As the Cheetahs prepare for their first Super Rugby play-off match, we contemplate their rise and its impact on South African rugby.
As the Cheetahs prepare for the first Super Rugby play-off match in their history, we contemplate the rise of the Bloemfontein-based franchise and its impact on South African rugby.
The Free State region of South Africa has long been famed for producing quality rugby players, with Grey College responsible for schooling the second most Springboks in South Africa's history. This dominance at school level is translated at junior provincial rugby where the Free State have won four of the last ten Craven Week competitions and have been runners-up on two further occasions.
However, for a long period the success of the region has ended there. This trend is changing though and there are two key points to consider as to why this is the case.
The first can be found in the strong base which the Cheetahs have formed and are now sustaining through the retention of international calibre players.
Of the last 100 players to be capped by the Springboks, 19 were attached to the Cheetahs at the time of their selection. Of the first 50, eight were from the Cheetahs. Only two of those players – Bevan Fortuin and Kabamba Floors, who with all due respect were hardly world beaters – remained with the union. Indeed, Jannie du Plessis, Gurthro Steenkamp, Gerrie Britz and Hanyani Shimange moved to 'bigger' franchises just months after making the step up to international rugby.
A look at the most recently capped players makes for quite different reading.
Of the last eleven Cheetahs to run out for the Springboks, only one – Bjorn Basson – moved to another franchise while Wian du Preez and Ashley Johnson headed overseas.
Crucially, Springbok vice-captain Adriaan Strauss has long stated his commitment to the Cheetahs as has Heinrich Brussow, who may not be a favourite of Heyneke Meyer at present but at one time was hot property.

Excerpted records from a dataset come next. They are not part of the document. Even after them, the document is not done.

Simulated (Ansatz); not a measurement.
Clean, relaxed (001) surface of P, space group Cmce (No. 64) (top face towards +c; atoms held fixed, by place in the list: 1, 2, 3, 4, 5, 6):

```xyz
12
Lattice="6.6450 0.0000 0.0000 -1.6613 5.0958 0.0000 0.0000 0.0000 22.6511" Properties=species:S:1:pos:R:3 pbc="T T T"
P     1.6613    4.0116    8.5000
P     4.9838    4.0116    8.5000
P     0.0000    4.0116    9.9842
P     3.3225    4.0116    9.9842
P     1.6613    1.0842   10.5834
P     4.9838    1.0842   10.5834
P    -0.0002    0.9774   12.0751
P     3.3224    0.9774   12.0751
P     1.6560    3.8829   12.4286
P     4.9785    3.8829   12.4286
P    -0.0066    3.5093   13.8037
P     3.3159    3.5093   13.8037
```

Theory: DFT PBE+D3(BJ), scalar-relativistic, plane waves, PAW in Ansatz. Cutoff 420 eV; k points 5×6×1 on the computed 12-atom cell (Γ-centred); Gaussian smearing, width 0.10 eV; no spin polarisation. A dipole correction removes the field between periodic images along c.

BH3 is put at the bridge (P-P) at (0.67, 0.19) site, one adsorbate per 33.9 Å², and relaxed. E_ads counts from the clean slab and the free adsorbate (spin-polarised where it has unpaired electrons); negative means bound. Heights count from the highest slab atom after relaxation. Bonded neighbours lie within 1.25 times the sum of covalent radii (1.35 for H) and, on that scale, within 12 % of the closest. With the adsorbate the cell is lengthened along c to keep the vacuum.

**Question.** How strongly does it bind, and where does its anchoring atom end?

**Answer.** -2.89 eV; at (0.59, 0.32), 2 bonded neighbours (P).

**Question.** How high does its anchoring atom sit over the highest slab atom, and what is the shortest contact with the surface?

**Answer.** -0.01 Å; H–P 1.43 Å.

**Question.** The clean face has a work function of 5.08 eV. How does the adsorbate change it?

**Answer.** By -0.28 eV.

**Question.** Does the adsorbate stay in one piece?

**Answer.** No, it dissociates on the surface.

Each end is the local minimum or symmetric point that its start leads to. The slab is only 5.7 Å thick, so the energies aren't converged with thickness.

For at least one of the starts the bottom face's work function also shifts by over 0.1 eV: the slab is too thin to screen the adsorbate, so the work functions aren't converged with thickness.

This trend has now been followed with two of the Springbok class of 2013, Willie le Roux and Trevor Nyakane, signing new deals despite interest from some of the country's big guns.
It's a player like Le Roux that brings us to the next point – the brand of rugby that the Cheetahs play.
For many South African fans the Cheetahs are strongly positioned as their 'second team' because for the neutral, Naka Drotske's side are certainly entertaining to watch. Long bored by the forward dominated, defence minded rugby played by other franchises, the attacking, open nature with which the Cheetahs play is a joy to watch – and it's become effective.
What's more, the likes of Le Roux have been given the chance to express their attacking flair for the national side and one only had to watch the June internationals to see what an impact he had on proceedings.
In addition, a player like Johann Sadie, whose exit from Western Province was heavily bemoaned before all confidence was battered out of him at the Bulls, is thriving with the freedom that has now been provided with.
The Cheetahs are unlikely to win this year's competition, with the fairytale perhaps set to end in Canberra on Sunday, but regardless, their impact has been felt both in the competition and on the national scene.
Without getting too carried away with the romanticism of the team's rise, it's quite possible that should they continue on this upward trend, the Cheetahs may become a strong force in South African rugby for years to come.